Source: “Trauma in organization”/ “Stuck” by Philippe Bailleur
As such, the approach described by Philippe Bailleur depends on the perceived tightness of the ‘trauma knot’. Step by step, he comes to a guiding ordering out of which a suitable approach can be developed. It is especially important for all involved parties that there is clarity about what is needed to make a positive difference in the case of organizational trauma.
And, keep in mind that there often is a real temptation to suggest the state of affairs is better than it actually is.
After exploring the current situation, the following well-considered strategies are to be considered:
- There is no sign of organizational trauma. In this case, it would be strange to talk about healing. In short: if it ain’t broke, don’t fix it. Counseling or organizational coaching may still be needed and relevant, but then without any link to trauma.
- At least one clearly defined incident has taken place. As a result, the organization or a part of the organization is still stuck in time. It’s possible to make a quick, targeted start in this circumstance.

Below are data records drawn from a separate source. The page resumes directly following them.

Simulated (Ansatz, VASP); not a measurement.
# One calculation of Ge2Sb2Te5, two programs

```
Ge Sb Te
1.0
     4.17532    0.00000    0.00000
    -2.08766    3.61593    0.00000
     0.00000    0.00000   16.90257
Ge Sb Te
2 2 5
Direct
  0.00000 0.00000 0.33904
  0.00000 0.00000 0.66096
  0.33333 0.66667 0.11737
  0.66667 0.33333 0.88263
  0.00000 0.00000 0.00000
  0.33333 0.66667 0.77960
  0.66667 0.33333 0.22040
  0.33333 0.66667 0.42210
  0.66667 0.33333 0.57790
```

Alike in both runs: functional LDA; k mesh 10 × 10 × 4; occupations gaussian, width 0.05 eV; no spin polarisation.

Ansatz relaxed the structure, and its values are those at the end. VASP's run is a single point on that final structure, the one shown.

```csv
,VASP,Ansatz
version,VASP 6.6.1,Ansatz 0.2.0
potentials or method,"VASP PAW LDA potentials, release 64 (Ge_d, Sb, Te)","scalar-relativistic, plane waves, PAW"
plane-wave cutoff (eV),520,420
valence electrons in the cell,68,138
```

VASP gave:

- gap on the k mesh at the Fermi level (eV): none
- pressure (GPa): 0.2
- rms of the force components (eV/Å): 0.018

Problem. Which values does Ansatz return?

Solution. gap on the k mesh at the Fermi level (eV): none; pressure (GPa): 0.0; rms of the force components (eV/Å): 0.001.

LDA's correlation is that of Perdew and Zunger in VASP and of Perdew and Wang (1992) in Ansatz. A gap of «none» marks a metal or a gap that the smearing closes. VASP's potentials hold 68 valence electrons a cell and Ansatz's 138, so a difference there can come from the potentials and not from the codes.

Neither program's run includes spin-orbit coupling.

- There have been multiple incidents. They are not linked to each other and as such, no one has been able to deal with them. You could think of this as a length of rope with several knots in it that you can calmly untie, one by one.
- A series of incidents and/or circumstances have created a cluster and, it is not easy to separate incidents from each other. Think of this as being a length of rope with knots on top of knots, or of a fine, gold necklace that has ended up completely knotted.